Bubble, Bubble, Toil and Trouble
by Gracchus
Since the largely unexpected—and to some, still shocking—outcome of the 2016 presidential election, many of the country’s leading liberal thinkers have been asking a question that is now emblazoned on the title page of Hillary Clinton’s new book: What Happened? Not content with trying to answer that question, liberals have gone on to flagellate themselves for failing to see it coming.
Leading the chorus of self-recrimination is Michael Moore, comedian, documentary film maker, and political activist. It was Moore who (by his account at least) all but begged Hillary Clinton’s campaign to pay more attention to Wisconsin, Michigan, and Pennsylvania, three formerly Democratic swing states that, by the thinnest of margins, tossed the electoral college to Trump. Moore’s theory of the case—his answer to the question: what happened?—has largely been accepted by those who are now torturing themselves.
Moore’s theory of the case involves two claims:
The first is that voters in “the heartland,” feeling ignored or patronized by “coastal” political, financial, and media elites, turned to Trump as a voice and a champion, as a man who wasn’t afraid to speak their language and “tell it like it is,” who was willing to take on the establishment and “drain the swamp”. In this account, the racism, misogyny, and economic selfishness of Trump voters played a minor role. They felt neglected; therefore, we must take them at their word and accept that they truly were.
The second claim is that these voters, whatever may be said about their crude and sometimes vicious behavior at Trump rallies and their embrace of the even cruder and more vicious presidential candidate, were in some fundamental sense right, that those who dwell on the two coasts do live in a “bubble,” detached from the real Americans who populate “the heartland”. These “bubble dwellers” are therefore called upon to empathize with, and to some extent excuse, those who dwell elsewhere. By implication, they are also called upon to concede the proposition that Trump supporters are more authentically American than the rest of us.
This is the narrative that now dominates nearly every account of the 2016 election. Scarcely a day goes by that some version of this narrative doesn’t appear on television or in one or more of our leading newspapers or magazines. It is a narrative that not only attempts to explain the outcome of the election but demands a confession of guilt and penitence from the “bubble dwellers” who failed to foresee it. According to this narrative, it is they who must open their eyes to what’s going on in the “real America;” it is they who must change their thinking and expiate their sins.

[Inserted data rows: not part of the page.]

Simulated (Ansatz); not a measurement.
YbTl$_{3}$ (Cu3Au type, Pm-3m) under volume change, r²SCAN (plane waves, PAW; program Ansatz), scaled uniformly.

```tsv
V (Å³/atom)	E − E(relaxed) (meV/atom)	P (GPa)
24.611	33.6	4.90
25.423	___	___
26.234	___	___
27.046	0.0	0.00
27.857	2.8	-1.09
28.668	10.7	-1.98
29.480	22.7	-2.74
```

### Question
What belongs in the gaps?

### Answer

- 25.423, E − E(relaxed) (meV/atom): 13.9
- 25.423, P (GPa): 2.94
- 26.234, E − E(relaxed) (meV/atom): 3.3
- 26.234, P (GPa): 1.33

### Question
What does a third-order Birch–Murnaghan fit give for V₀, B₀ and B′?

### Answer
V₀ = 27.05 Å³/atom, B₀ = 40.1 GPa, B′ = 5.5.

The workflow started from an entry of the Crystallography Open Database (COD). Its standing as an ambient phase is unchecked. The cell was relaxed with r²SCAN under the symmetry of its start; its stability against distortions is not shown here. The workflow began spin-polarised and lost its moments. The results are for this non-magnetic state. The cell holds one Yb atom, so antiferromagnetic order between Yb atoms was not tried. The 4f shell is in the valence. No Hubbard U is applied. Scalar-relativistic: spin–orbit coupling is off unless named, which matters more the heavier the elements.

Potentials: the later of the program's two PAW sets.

We shouldn’t be surprised by this twisted thinking. When something goes wrong in our public life, the first instinct of liberals is to blame themselves. The first instinct of conservatives, on the other hand, is to blame their enemies. While liberals are forever insecure about their own own motives, conservatives are forever certain that they, and they alone, are in the right—because a sense of righteous condemnation lies at the heart of conservative thought. This divide between two opposing political temperaments has a long history, and it isn’t likely to dissipate any time soon. To quote the Book of Common Prayer: As it was in the beginning is now and ever shall be.
Or maybe not.
It’s time to put a stop to the nonsensical proposition that those who live in the so-called heartland have any claim to being uniquely and authentically American. It is time to ignore their caterwauling about out-of-touch coastal elites. It isn’t the coastal elites who inhabit a social, cultural, and economic bubble; it’s the idiots who voted for Donald Trump. They are the ones who are out of touch with the real world. They are the ones who prefer self-pity over self-knowledge. They are the ones who demand that the rest of us “feel their pain” rather than facing up to the painful realities of the world as it actually is. They are the minority of Americans who dwell in a bubble of ignorance.
The 20, largely coastal, states that voted for Hillary Clinton constitute a majority of the country’s population and are responsible for two-thirds of our GDP. The number of college graduates in those states is 48 percent; in the states that voted for Trump, the number is 36 percent. Massachusetts and Connecticut, two states that voted overwhelmingly for Clinton, have the highest SAT scores in the nation. Alabama and West Virginia, two states that voted overwhelmingly for Trump, have the lowest. This does not mean that Trump voters are unintelligent. But it does mean that they are ignorant. The correlation between education and knowledge is indisputable. There is no escaping the reality that voters in Alabama and West Virginia simply know less, about nearly everything, than voters in Massachusetts and Connecticut. It may be impolite to say so, but that doesn’t make it untrue.
There is, of course, a difference between accidental and willful ignorance. It may be possible to excuse the ignorance of those who don’t know any better because they have never had an alternative. It is not possible, however, to excuse those who embrace ignorance deliberately and with fervor, as if ignorance were itself a sign of virtue.
No group of willfully ignorant Americans has embraced Donald Trump with more fervor than White Evangelical Christians. A majority of White Evangelicals deny evolution and climate change; many of them believe that the sun revolves around the earth, that astrology has a scientific basis, and that homosexuality causes hurricanes. If such people had a scintilla of self-reflection, they could look up the facts and choose facts over fiction. They have decided to choose otherwise.
These are the people who live in the real “bubble”— a bubble of delusion, medieval ignorance, and prejudice. To feel sorry for them, to excuse their behavior, to pretend that they are more authentically American than the rest of us, is a travesty.
It’s time for liberals to stop blaming themselves for living in a bubble. The real blame lies elsewhere—with the bubble-dwellers who voted for Donald Trump.